Scafides & Petrakou (No 4)
[2023] FedCFamC1F 78
FEDERAL CIRCUIT AND FAMILY COURT OF AUSTRALIA (DIVISION 1)
Scafides & Petrakou (No 4) [2023] FedCFamC1F 78
File number: SYC 1814 of 2020 Judgment of: CAMPTON J Date of judgment: 20 February 2023 Catchwords: FAMILY LAW – PROPERTY – EXPERT EVIDENCE – Application to rely on further expert evidence as to the value of a real property, where a single expert witness has been appointed to opine on that matter Where the Court is not satisfied that any of the matters identified in r 7.08(2) of Federal Circuit and Family Court of Australia (Family Law) Rules 2021 (Cth) apply – Where both witnesses adopt a comparable sales methodology in valuing the subject property – Where there is some difference in the weight each expert attaches to what they consider to be directly comparable sales – Where the experts have engaged in a conference pursuant to r 7.25 – Where the difference in value itself is not a special reason as identified by the rule to ground leave to adduce opinion evidence from an adversarial expert – Application dismissed. Legislation: Family Law Act 1975 (Cth) s 79
Federal Circuit and Family Court of Australia (Family Law) Rules 2021 (Cth) Pt 7.1, rr 7.02, 7.08, 7.25
Cases cited: Commonwealth v Milledge (1953) 90 CLR 157; [1953] HCA 6
Neales & Neales (2022) FLC 94-079; [2022] FedCFamC1A 41
Scafides & Petrakou [2023] FedCFamC1F 62
Division: Division 1 First Instance Number of paragraphs: 20 Date of hearing: 20 February 2023 Place: Sydney Counsel for the Applicant: Mr Dura Solicitor for the Applicant: Sexton Family Law Counsel for the Respondent: Ms Gillies SC Solicitor for the Respondent: O’Sullivan Legal Counsel for the Independent Children's Lawyer: Mr Ladopoulos Solicitor for the Independent Children's Lawyer: Sarah Bevan Family Lawyers ORDERS
SYC 1814 of 2020 FEDERAL CIRCUIT AND FAMILY COURT OF AUSTRALIA (DIVISION 1)
BETWEEN: MR SCAFIDES
Applicant
AND: MS PETRAKOU
Respondent
INDEPENDENT CHILDREN'S LAWYER
order made by: CAMPTON J DATE OF ORDER: 20 February 2023 THE COURT ORDERS THAT:
1.The husband’s Application in a Proceeding filed 20 January 2023 is dismissed.

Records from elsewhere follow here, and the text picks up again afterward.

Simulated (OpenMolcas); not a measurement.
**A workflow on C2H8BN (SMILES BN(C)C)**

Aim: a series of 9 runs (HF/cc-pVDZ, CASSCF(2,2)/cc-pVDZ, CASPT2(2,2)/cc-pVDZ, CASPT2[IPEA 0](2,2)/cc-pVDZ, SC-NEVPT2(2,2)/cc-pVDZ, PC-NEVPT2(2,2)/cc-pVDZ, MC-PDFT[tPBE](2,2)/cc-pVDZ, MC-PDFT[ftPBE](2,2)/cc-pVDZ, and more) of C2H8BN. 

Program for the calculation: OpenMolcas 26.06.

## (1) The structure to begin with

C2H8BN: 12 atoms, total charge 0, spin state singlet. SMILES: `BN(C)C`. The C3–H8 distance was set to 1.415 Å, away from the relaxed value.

2.Each of the husband and the wife’s costs of and incidental to the husband’s Application in a Proceeding filed 20 January 2023 are reserved.
Note: The form of the order is subject to the entry in the Court’s records.
Note: This copy of the Court’s Reasons for judgment may be subject to review to remedy minor typographical or grammatical errors (r 10.14(b) Federal Circuit and Family Court of Australia (Family Law) Rules 2021 (Cth)), or to record a variation to the order pursuant to r 10.13 Federal Circuit and Family Court of Australia (Family Law) Rules 2021 (Cth).
Section 121 of the Family Law Act 1975 (Cth) makes it an offence, except in very limited circumstances, to publish proceedings that identify persons, associated persons, or witnesses involved in family law proceedings.
IT IS NOTED that publication of this judgment by this Court under the pseudonym Scafides & Petrakou has been approved pursuant to s 121(9)(g) of the Family Law Act 1975 (Cth).
EX TEMPORE REASONS FOR JUDGMENT
CAMPTON J:
The husband by an Application in a Proceeding filed 20 January 2023 seeks leave to adduce and rely upon evidence of a real property valuer, Mr F, as to the value of real property held by the wife at B Street, Suburb C, (“the Suburb C property”). That property has been the subject of opinion evidence given by the single expert witness, Mr E, in his report dated 19 October 2022. Mr E’s report has become Exhibit 9 in these proceedings.
In support of his relief sought the husband relies on two affidavits of Mr F, the first filed on 20 January 2023 and the second filed on 17 February 2023. The first affidavit of Mr F attaches what might be described as a critique of Mr E’s opinion. That critique is dated 19 January 2023. The second affidavit attaches to it a valuation undertaken by Mr F of the Suburb C property as at 31 January 2023 and issued on 2 February 2023. The wife concedes that she received Mr F’s report issued on 2 February 2023 on or about that date.
Mr E, as the single expert witness, opined that the value of the Suburb C property at $3.15 million. By way of his critique dated 19 January 2023, Mr F opined that the Suburb C property had a value in the range of $3.3–3.5 million in his critique. His report attached to the second affidavit opines a value of $3.5 million.
On 3 February 2023, the wife filed a Response to the husband’s Application in a Proceeding seeking that it be dismissed and that the husband pay her costs of an incidental the application. She relied on her affidavit filed on 3 February 2023 in support of her Response.
The husband’s Application in a Proceeding and the wife’s Response thereto came before me on 15 February 2023, some five days prior to the first day of the trial. I made orders requiring the parties to facilitate a conference with Mr E pursuant to r 7.25 of the Federal Circuit and Family Court of Australia (Family Law) Rules 2021 (Cth) (“the Rules”) and otherwise adjourned the application in a proceeding to be determined at trial. For reasons best known to the husband, he did not appraise the Court as to the fact or terms of Mr F’s valuation report issued on 2 February 2023 for the purposes of the hearing on 15 February 2023. This judgment assumes familiarity with the reasons for judgment delivered on that date, being Scafides & Petrakou [2023] FedCFamC1F 62 (“the earlier reasons”).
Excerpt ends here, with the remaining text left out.